A good technician will make that pain go away, and ease the worry of any other nags in your preferred axe.
As an aside, one of my favourite challenges is punk-proofing guitars for some of the local rockers. They are brutal on their instruments and they have to hold up.
Loose strap buttons? Nope.
Noisy, loose jack? Nada.
Scratchy pots? Uh uh.
Pickup ring chattering? Taken care of.
And the biggie? Tuning?...
That one’s SO big it get’s it’s own designation:
2. Stays In Tune Better
The reasons can be many; tuners, saddles, strings, operator error… The list goes on.
They’ll all go away with a proper setup (well, at least most of them – operator error knows no bounds). The tuning gods will smile and there will be harmony in the guitar universe.
1. Maximum Self-Expression
Beyond all the physical manifestations of having a guitar set up properly, one thing stands out in my mind as a clear winner – the why.
Why do we as guitar players even pick it up in the first place? Why do we want an instrument that’s trouble free?

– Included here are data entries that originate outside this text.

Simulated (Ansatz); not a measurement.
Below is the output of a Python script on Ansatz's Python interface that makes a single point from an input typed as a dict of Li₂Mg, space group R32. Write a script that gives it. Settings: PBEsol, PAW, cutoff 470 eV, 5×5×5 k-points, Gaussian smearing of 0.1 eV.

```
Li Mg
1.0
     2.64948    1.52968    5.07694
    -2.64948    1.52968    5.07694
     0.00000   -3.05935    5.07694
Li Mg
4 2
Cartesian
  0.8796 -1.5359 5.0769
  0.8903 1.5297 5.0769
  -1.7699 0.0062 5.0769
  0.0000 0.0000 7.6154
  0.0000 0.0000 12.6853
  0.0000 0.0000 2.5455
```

The net result is a guitar that’s much more stable, predictable and dependable. and an extension of your true emotional self.
So The Question Remains:
What does a guitar setup cost?
For a tip-to-toe nuts and bolts setup you’re looking at an average fee of $70 or so depending on the level of work involved, style of guitar etc. Like anything else that requires labour – time is money.